Arab “Kingdom Republics” and Constitution Changes

The constitutional articles relating to the term of the President of the Republic in the Arab States are the most vulnerable to changes likewise most of totalitarian regimes.
Changing these articles according to the needs of the ruler is frequent since the executive power controls both state institutions (parliament and the judiciary) and the media, helped by intelligence services which do not hesitate to intervene in every move, and to suppress any dissent.

By Victorios Bayan Shams
February 27, 2019

These rulers’ priorities are not economics, politics, education or social issues but two issues: the fight against “terrorism” and the protection of the country from any external interference even if the people faces a sharp decline in living conditions, unprecedented poverty, illiteracy, lack of freedom of organization and expression, backwardness, no safety and the spread of bribery, waste, corruption and favoritism.

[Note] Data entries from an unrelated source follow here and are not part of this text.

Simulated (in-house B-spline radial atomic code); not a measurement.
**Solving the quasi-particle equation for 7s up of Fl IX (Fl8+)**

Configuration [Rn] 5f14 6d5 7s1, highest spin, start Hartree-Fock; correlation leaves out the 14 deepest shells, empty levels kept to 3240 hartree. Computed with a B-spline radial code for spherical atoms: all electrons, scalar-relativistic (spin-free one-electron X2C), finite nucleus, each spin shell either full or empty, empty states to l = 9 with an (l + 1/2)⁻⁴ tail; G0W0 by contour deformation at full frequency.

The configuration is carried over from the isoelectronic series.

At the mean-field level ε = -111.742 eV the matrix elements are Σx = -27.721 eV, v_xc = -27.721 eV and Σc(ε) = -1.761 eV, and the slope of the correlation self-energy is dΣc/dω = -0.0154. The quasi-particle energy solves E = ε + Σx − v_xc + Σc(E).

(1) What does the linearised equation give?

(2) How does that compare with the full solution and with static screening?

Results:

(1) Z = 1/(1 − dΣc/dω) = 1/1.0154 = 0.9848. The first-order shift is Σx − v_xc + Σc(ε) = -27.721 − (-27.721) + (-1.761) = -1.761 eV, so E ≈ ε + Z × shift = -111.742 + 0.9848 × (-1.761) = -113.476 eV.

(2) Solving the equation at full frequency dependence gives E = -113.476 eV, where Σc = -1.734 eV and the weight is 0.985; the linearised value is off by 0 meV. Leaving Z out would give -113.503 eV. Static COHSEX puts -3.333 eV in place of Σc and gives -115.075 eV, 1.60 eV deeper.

The Youth whose energies are drained by unemployment and despair, seek better opportunities outside their countries which possess vast wealth, whether oil or others.

The Arab Revolutions, when working people dared to say “no”, destroyed the walls of terror. But the price in lives was very high, surpassing what these peoples have paid in their struggle throughout their history against the foreign invasion of their countries. Then a new concept emerged: “internal occupation”.


In Syria, after former President Hafez al-Assad passed away in June 2000, the intelligence services instructed the People’s Assembly to convene and change the constitutional article No. 83 concerning the age of the President from 40 years old to 34, Bashar Assad’s age then. The presidency of the Republic was inherited from father to son. The Syrian constitution does not specify a limit for presidential terms. Hafez el Assad ruled until his death in 2000, and his son continued until today.

In violation of constitutional norms that require the election of a general constituent assembly to write a new constitution or to make fundamental amendments to it, the 1973 and 2012 amendments are the only ones in the history of Syria which were not passed by an elected parliament. Committees have been assigned to change the constitution and then submit it to popular referendum under the supervision of the intelligence services.
The worst was to happen. Russia has submitted a draft in 2017 to amend 23 articles of the 2012 Syrian Constitution, keeping the paragraph related to the President of the Republic mandate and the number of terms he may serve. Supporters of the Syrian regime did not bother with the fact that a foreign power was changing the constitution. Their concern was only about the fact that Bashar al-Assad could remain in power until 2028. Then, in 2018, Russia, Turkey and Iran in cooperation with the United Nations, formed a group to address constitutional changes.
The revolution, from the beginning, was not about changing the constitution (which is not followed particularly issues related to human rights and freedom of opinion and expression) but about changing the whole regime and its oppressive intelligence services.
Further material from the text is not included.